Business partners like RCL FOODS and SELATI Sugar are not just funders—they are engaged participants. They offer time, transport, local insights, and advocacy. Similarly, local NGOs tailor their programmes to the context, responding to what’s needed by the community.
Outcomes That Matter
The model is being tracked through a robust shared monitoring framework, with promising results:
- Nearly 6,000 children reached across implementation phases
- Over 90% parent participation in Eat Love Play Talk parenting education sessions
- Expanded early learning access in previously unreached villages
- Increased interdepartmental coordination, reducing duplication and increasing efficiency
- Strengthened community ownership through YCFs and parent leadership
- Transfer of techncial and ecosystem building skill to implementing parents who employ local young people and professionals.
Systemic Challenges That Remain
While the Everyone Gets to Play model is demonstrating clear results, it also reveals persistent systems-level barriers that continue to exclude the most vulnerable young children. These challenges are embedded in how services are structured, funded, and accessed.
Children with disabilities, undocumented children, and those living in remote rural areas remain disproportionately excluded from the full basket of services. This is not due to a lack of will, but due to fragmented referral pathways, inaccessible infrastructure, data blind spots, and limited frontline capacity to respond to diverse needs. Issues in integration of services remains constant over the communities.

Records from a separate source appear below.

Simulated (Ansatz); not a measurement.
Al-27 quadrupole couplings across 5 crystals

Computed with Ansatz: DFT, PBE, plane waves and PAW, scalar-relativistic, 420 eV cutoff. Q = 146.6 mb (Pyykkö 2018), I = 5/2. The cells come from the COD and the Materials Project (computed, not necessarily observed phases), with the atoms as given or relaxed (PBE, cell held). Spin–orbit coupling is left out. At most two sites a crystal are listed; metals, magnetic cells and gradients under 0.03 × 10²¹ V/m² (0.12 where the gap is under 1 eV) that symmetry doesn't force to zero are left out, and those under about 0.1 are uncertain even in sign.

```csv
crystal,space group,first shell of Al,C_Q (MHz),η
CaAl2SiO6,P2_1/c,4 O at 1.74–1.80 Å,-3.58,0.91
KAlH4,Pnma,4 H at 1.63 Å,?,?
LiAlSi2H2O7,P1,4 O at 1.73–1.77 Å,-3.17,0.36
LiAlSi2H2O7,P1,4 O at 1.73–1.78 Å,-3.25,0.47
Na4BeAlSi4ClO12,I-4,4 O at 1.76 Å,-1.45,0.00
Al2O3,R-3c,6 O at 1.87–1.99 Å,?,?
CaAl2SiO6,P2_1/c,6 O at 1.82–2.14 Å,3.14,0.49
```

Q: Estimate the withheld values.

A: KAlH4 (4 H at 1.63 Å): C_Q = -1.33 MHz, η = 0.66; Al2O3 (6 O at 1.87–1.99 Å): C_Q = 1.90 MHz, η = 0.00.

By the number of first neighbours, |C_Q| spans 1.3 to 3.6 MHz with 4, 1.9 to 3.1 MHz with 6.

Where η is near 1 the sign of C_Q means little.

Everyone Gets to Play is about ecosystem building Our teams work passionately and with intention to to build local systems of care that are cooperative, data-informed, and community-owned. It’s a model for making national policy tangible and responsive at local district level in South Africa.
As Community Development Lead, Jabu Mthembu Dlamini reflects:
“This work is about staying the course, building relationships, holding space for dialogue, and staying committed to what we can do together that we cannot do alone. It’s not a quick fix, it’s a long game.”
Everyone gets to play. That’s the model. That’s the invitation.